Avo trees and children teach me again
Published by Jen August 13th, 2007 in GeneralAs I explained in a much earlier blog, my children continually teach me truths. On this occasion it was a combination of my youngest daughter, Kerryn (aged 10 years) and a large avo tree that provided the lesson for me.
It is a Saturday afternoon. Typical Gauteng winter afternoon weather…perfect. The children (2 girls and 2 boys all of a similar age) are playing themselves into a stupor outside in the glorious sunshine. My sister, my mom and I are looking at photos of my other sister on the laptop. We hear a creak, a crash and then the silence……followed by a long wail!
Before I can leap up, put the laptop down, disentangle myself from the cables, my mom has sprinted outside and run smack into a large avo tree branch (this branch was duly cut off by mom this weekend). I finally get to the avo tree to find Kerryn dazed and bleeding, my mom dazed and wobbly. I take charge, issuing instructions to my sister to deal with mom, whilst I go into first aid mode. Check if Kerryn can feel her toes etc. Eventually, I carry her inside, I put ice on all the swelling bits and clean up and bandage all the bleeding bits. Then try and persuade a weepy child who had a VERY late night the previous night, to stay awake so that I can monitor her for concussion.

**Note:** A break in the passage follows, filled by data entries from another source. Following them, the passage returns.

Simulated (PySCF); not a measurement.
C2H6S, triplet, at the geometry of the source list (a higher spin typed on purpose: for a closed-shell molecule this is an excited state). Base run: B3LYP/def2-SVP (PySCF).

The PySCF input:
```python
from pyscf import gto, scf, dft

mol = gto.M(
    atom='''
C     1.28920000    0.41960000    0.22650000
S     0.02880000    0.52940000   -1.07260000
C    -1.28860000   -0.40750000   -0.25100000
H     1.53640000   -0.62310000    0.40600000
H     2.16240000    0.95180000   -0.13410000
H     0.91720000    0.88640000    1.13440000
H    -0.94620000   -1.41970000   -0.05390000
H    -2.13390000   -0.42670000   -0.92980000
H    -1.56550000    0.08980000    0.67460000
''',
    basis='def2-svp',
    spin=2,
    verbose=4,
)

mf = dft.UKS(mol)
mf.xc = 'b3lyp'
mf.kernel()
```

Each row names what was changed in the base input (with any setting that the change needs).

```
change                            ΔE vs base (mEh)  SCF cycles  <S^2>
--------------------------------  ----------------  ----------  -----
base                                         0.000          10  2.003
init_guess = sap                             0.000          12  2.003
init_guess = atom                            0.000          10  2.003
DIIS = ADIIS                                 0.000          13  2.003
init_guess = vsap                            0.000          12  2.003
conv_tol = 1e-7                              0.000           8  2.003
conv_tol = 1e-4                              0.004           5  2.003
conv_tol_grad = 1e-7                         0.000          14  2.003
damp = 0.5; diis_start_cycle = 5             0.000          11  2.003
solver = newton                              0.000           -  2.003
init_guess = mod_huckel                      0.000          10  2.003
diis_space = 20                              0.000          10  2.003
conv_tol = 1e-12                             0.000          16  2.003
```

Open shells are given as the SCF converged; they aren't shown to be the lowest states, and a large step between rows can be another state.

2 days later she is absolutley fine. No broken bones, no sprains, just a graze on her face. I have gone to see how high the tree is…..extremely high. But I was not sure from where she fell. So I asked her what happened.
“I was playing I was swimming in the sea. When I came above the leaves I was coming out of the water, when I went below the leaves I was swimming under the water. I had just come out of the water and was swimming under the water when I grabbed a branch to come out of the water again then I was swimming and landed on the ground!! I didn’t even know I was falling. I didn’t fall, the branch broke!”
Three things, immediately, were apparent to me.
Firstly, she was at the very TOP of the tree, she fell FAR.
Secondly, my innate knowedge of Kerryn was not wrong. Kerryn is one of those people that just knows where she is in the world physically and has immense control over her body. She just doesn’t fall. So I had been battling with the idea that she had fallen. She doesn’t fall.
Thirdly her comment ‘I didn’t fall, the branch broke” spoke volumes about her attitude to life.
This was my learning from her and the avo tree. Sometimes bad things happen, that just happen. It is not caused by you, you are only the recipient. Deal with it. There is no blame or guilt. It just is! I think if I had been the one climbing the tree I would have said ” I am so clumsy, I fell”. Now, I hope I can look at situations more realistically and just deal with them without the blame or guilt.
Thank you Kerryn.
3 Responses to “Avo trees and children teach me again”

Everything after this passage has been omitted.